Open-water events are ideal places to practice your triathlon swim skills—and maybe meet some single-sport friends while you’re at it.
Traditionally, single-sport athletics and triathlon are kept separate, but according to Rob Butcher, executive director of United States Masters Swimming, the lines between USMS and USA Triathlon have recently become more blurred. Nearly 20 percent of USMS members are interested or actively participating in triathlons, and triathletes regularly swim in Masters programs.
Butcher says that USMS and USAT have been working together on a dual-sanction for open-water events. “The athletes will benefit by needing only one membership, and the race directors will be able to market to a broader group of athletes.” 2008 Olympian Jarrod Shoemaker hosted five open-water events in Clermont, Fla., earlier this year, and has more slated for 2013. In the future, expect to see companion open-water events at some of the big triathlons around the country.
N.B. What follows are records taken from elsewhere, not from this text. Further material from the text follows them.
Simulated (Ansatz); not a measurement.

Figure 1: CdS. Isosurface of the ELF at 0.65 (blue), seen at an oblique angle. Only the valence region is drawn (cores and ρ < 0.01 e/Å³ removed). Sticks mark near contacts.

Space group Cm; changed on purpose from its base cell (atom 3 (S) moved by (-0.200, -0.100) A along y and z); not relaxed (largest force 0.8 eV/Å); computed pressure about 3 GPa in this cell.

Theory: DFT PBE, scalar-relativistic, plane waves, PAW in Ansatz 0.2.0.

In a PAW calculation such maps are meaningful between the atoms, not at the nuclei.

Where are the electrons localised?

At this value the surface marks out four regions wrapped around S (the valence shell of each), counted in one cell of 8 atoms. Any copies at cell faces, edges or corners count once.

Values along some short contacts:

Open-water events are ideal places to practice your triathlon swim skills—and maybe meet some single-sport friends while you’re at it. Try one of these challenging upcoming races.
Boston Light Swim
Boston • Aug. 18, 2012 • 8 miles
If you’re tough enough, this 8-mile beast swims through the inner islands of the Boston Harbor, passing the Boston Lighthouse and bridges along the way.
Team Fort Collins
Fort Collins, Colo. • Aug. 19, 2012
1.2-mile, 2.4-mile, 10K options
The Horsetooth Swim takes place in a man-made reservoir at the foothills of the Rocky Mountains. The event appeals to both the hardcore open-water swimmer (the 10K requires your own support crew) and triathletes.
Waikiki Roughwater Swim
Honolulu, Hawaii • Sept. 3, 2012
Swimmers contend with big surf and strong currents while swimming over beautiful Hawaiian coral reefs.
La Jolla Rough Water Swim
La Jolla, Calif. • Sept. 9, 2012
1-mile and 3-mile options
The Rough Water Swim has been a tradition since 1916, hosting more than 2,000 athletes every year in the picturesque La Jolla Cove.
Lake Travis Relay
Austin, Texas • Oct. 13, 2012
10–12 miles per team
Six swimmers on each team complete a 20-minute swim, a 15-minute swim and a 10-minute swim until the finish. (Last year, a guy by the name of Lance Armstrong was on the winning team.)